Handy machine learning tools in the spirit of scikit-learn.
Project description
extrakit-learn
Machine learnings components built to extend scikit-learn. All components use scikit's object API to work interchangably with scikit components. It is mostly a collection of tools that have been useful for Kaggle competitions. extrakit-learn is in no way affiliated with scikit-learn in anyway, just inspired by it.
Installation
pip install xklearn
Components
- CategoryEncoder - Like scikit's LabelEncoder but supports NaNs and unseen values.
- CountEncoder - Categorical feature engineering on a column based on value counts.
- TargetEncoder - Categorical feature engineering on a column based on target means.
- MultiColumnEncoder - Apply a column encoder to multiple columns.
- FoldEstimator - K-fold on scikit estimator wrapped into an estimator.
- FoldLightGBM - K-fold on LGBM wrapped into an estimator.
- FoldXGBoost - K-fold on XGBoost wrapped into an estimator.
- StackClassifier - Stack an ensemble of classifiers with a meta classifier.
- StackRegressor - Stack an ensemble of regressors with a meta regressor.

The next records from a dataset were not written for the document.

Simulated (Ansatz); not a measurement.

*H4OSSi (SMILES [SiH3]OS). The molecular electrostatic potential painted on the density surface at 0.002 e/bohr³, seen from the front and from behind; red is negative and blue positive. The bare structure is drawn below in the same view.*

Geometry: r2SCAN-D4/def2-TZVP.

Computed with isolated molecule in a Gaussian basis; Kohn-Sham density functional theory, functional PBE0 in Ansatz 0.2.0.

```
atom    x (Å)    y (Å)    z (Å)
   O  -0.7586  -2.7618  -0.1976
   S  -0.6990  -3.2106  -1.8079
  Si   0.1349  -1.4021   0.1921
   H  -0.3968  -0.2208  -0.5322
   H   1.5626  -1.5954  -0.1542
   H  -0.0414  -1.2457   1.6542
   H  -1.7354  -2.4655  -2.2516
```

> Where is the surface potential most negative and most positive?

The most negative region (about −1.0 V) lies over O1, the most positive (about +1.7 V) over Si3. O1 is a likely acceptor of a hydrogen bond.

- compress_dataframe - Reduce memory of a Pandas dataframe.
Hierachy
xklearn
│
├── preprocessing
│ ├── CategoryEncoder
│ ├── CountEncoder
│ ├── TargetEncoder
│ └── MultiColumnEncoder
│
├── models
│ ├── FoldEstimator
│ ├── FoldLightGBM
| ├── FoldXGBoost
| ├── StackClassifier
| └── StackRegressor
|
└── utils
Example
from xklearn.models import FoldEstimator
CategoryEncoder
Wraps scikit's LabelEncoder, allowing missing and unseen values to be handled.
Arguments
unseen
- Strategy for handling unseen values. See replacement strategies below for options.
missing
- Strategy for handling missing values. See replacement strategies below for options.
Replacement strategies
'encode'
- Replace value with -1.
'nan'
- Replace value with np.nan.
'error'
- Raise ValueError.
Example
from xklearn.preprocessing import CategoryEncoder
...
ce = CategoryEncoder(unseen='nan', missing='nan')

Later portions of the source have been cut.